"People have it in their minds that only girls are available. That's not true, but the only boys who are available are those with special needs. There are tons and tons of boys who never get considered because of those needs," she said.
In his kindergarten class last year, Jerry scored 100 percent on everything. All the Skaff children do very well in school.
The family marveled at the ease of Jerry's adaptation into their family because he was the eldest of the children they'd adopted.
"We prayed really hard that he wouldn't be afraid and would adjust smoothly. We prayed that if he did that, then we'd give all the credit where it was due -- to God for blessing us with an amazing family."
Through their connection with international adoptions and their strong faith, Stephenson and Sherri Willis (see accompanying story) share a desire to spread the word about the joy of special-needs and international adoptions. Stephenson especially wants to help match prospective parents with resources.
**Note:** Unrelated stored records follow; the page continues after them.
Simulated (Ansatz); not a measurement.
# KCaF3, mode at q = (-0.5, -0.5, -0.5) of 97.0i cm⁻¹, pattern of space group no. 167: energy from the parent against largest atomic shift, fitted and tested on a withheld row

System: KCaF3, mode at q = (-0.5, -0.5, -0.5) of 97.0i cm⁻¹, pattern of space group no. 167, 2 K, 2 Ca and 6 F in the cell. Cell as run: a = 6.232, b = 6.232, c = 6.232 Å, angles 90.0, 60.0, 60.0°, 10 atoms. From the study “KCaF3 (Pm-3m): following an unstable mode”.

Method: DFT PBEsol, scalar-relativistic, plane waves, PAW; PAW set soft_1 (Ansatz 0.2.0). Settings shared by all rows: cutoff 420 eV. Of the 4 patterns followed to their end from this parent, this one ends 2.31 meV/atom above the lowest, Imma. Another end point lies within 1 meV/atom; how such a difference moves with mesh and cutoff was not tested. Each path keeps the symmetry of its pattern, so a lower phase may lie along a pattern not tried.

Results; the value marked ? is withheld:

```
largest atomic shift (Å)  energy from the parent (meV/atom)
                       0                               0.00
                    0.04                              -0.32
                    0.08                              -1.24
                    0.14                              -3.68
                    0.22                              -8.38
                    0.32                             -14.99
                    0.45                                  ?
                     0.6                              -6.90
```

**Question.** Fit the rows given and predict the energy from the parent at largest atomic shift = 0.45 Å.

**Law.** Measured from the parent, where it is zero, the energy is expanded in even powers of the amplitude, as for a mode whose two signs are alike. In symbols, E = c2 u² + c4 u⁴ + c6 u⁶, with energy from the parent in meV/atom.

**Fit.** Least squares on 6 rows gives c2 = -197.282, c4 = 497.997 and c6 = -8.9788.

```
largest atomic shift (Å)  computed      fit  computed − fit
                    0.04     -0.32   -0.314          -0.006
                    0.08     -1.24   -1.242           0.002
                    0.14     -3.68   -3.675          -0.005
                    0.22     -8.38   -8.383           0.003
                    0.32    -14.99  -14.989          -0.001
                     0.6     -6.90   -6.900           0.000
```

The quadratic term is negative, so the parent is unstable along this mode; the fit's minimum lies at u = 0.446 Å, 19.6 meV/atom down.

"I'm blessed to have the greatest job in the world, but I consider my side work in advocating and in spreading the word that this is not a hard thing to do. If anybody is interested, I am more than happy to talk to them," Stephenson said.
"There are so many countries. I'm super familiar with China, but there are waiting children all over the world."
She acknowledges that adoption is expensive but emphasizes that help is available through organizations and foundations such as one founded by singer Steven Curtis Chapman.
"People think the expense is impossible. Yes, there's expense, but there are ways to lessen the expense. There are grants available. People do fundraising," she said.
"I'm in debt up to my eyeballs, and I am delighted to be. We've invested in our kids and their future."